It's hard to be able to judge battery life without testing for 500 recharge cycles or more. You can't reliably judge it by using the battery display in the camera. The Battery University website shows some gradual deterioration of all Li-Ion batteries with time and use. Charging at 50% levels appears to extend life - even if you run through 3 times as many battery recharge cycles.
Cool temperatures are best - even cooler than the 59-75 degrees recommended by Nikon. Freezing applies to other types of batteries and does not help Li-ion.
Most better chargers have cutoff technology that stops charging the battery once a full charge is reached. Your laptop battery uses that technology. If you do not have a charger that cuts off - or if your battery remains warm on the charger hours after completing charging, you need to be more careful.
The approach I use is to top off batteries after use, keep batteries inside at normal room temperature, and rotate batteries among cameras so that all batteries are used. I've got a couple of batteries from my D200 that are still performing fine.
#11. "RE: Battery care and storage" In response to Reply # 9
I have had a couple of responses from Nikon support related to my open ticket. The most recent was sending me a data sheet with care instructions for Nickel batteries saying they cover the EN-EL15. The instructions were from Matsushita Battery Industrial Co. and prepared in 2003. I responded that the EN-EL15 is a Li-ion battery not a nickel battery. Hopefully I will get response that makes sense soon.
Gives you a lot of warm fuzzies about Nikon's technical support.
#12. "RE: Battery care and storage" In response to Reply # 11
Eric, I have had an ongoing argument with Nikon for years about their instructions on the use and maintenance of Li-Ion batteries.
To put it bluntly, in my opinion, they have been and continue to be flat out wrong!
I have a trove of more communications with them than I care to count.
Somehow, I think their minds haven't left the 1980's.
I have contacted Li-Ion manufacturers including Sanyo, Hitachi and Duracell.
Here are the facts about Li-Ion batteries as I understand it from these companies.
Storage - Store Li-Ion batteries in a cool place with somewhat under a 50% charge.
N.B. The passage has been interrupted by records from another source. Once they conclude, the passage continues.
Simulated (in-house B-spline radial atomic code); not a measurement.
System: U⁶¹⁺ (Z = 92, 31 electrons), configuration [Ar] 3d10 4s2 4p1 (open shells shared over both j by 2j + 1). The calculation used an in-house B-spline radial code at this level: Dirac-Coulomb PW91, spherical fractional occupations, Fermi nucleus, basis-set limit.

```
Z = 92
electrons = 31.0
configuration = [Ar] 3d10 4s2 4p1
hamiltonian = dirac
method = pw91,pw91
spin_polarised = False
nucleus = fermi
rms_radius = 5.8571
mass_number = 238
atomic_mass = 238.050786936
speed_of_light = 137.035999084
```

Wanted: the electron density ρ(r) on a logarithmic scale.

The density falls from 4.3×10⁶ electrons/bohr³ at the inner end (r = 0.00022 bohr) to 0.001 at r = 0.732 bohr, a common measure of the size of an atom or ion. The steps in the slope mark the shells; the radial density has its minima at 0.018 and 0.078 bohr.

Li-Ion batter manufacturers typically ship Li-Ion batteries with about a 40% charge. If that's good enough for them, it sounds reasonable that we should essentially adopt that for our storage of the batteries.
Li-ion should never be discharged too low, and there are several safeguards to prevent this from happening, the main one being the battery's own protection circuit.
If somehow you manage to deep discharge an Li-Ion battery to low, the protection circuit will put the battery into sleep mode, rendering the battery useless. Most chargers are not capable of waking up these batteries. They are as good as dead for most people at that point. For long term storage the battery needs to be charged to 40%-50% to prevent the battery from entering sleep mode.
Li-Ion batteries don't need to be fully charged to work well.
Li-Ion batteries don't have a memory like the old NiCad batteries, so, if desired you can top them off without reducing their life.
Li-Ion batteries start dying the minute they're charged for the first time. As long as they aren't abused, they will last about 500 cycles.
Because of the protection circuit, it's tough to overcharge Li-Ion batteries. Think about all those Li-Ion batteries in laptops which are constantly plugged in.
#13. "RE: Battery care and storage" In response to Reply # 12
Nice summary of the key points. The only difference I have seen is a reported 2000 cycles if you recharge the batteries at 50% rather than letting them drain fully.
I finally got some useful information from Nikon. I've attached the EN-EL15 battery data sheet from the manufacturer - Sony. It does not address long term storage, but everything else looks consistent with our thoughts about travel, safety, temperatures, etc.
#14. "RE: Battery care and storage" In response to Reply # 13 Tue 27-Mar-12 07:46 PM by Ned_L
Eric, I should have been clearer, but I wanted to stay brief, something I don't do here as much as I should (LOL), even though my articles are, as my editors impose word limits on print and online articles. After all, they're selling advertising and articles and columns can't interfere with that.
With regard to the 500 vs. 2,000 cycles, my practical experience, and from data I've seen published, is that at 100% depth of discharge (Actually it's not 100% as that would render the battery useless, but typically somewhere between 95%-93% where the protection circuit stops discharge screaming, "no mas" and the battery is functionally dead until you recharge.) you get 500 cycles, typically.
I doubt there are many who will replace their batteries with a fresh set when they reach 50%. I know I rarely do, if I'm out shooting all day, even though I know it will prolong the number of cycles I can get from the batteries. Many don't even have spares. I think most people probably average about 75% discharge and can expect 700 cycles at that point.
I have tried to get to the right person at Nikon about this problem of misinformation, but so far, I don't think I have, as I've gotten no where. I'm hoping at the next PDN PhotoPlus Expo in NYC, I can get to the right person, or at least get their contact information. I'll be setting up an appointment with Nikon there. It's a good place to talk as upper level Nikon USA personnel are available, and typically a few from Japan too.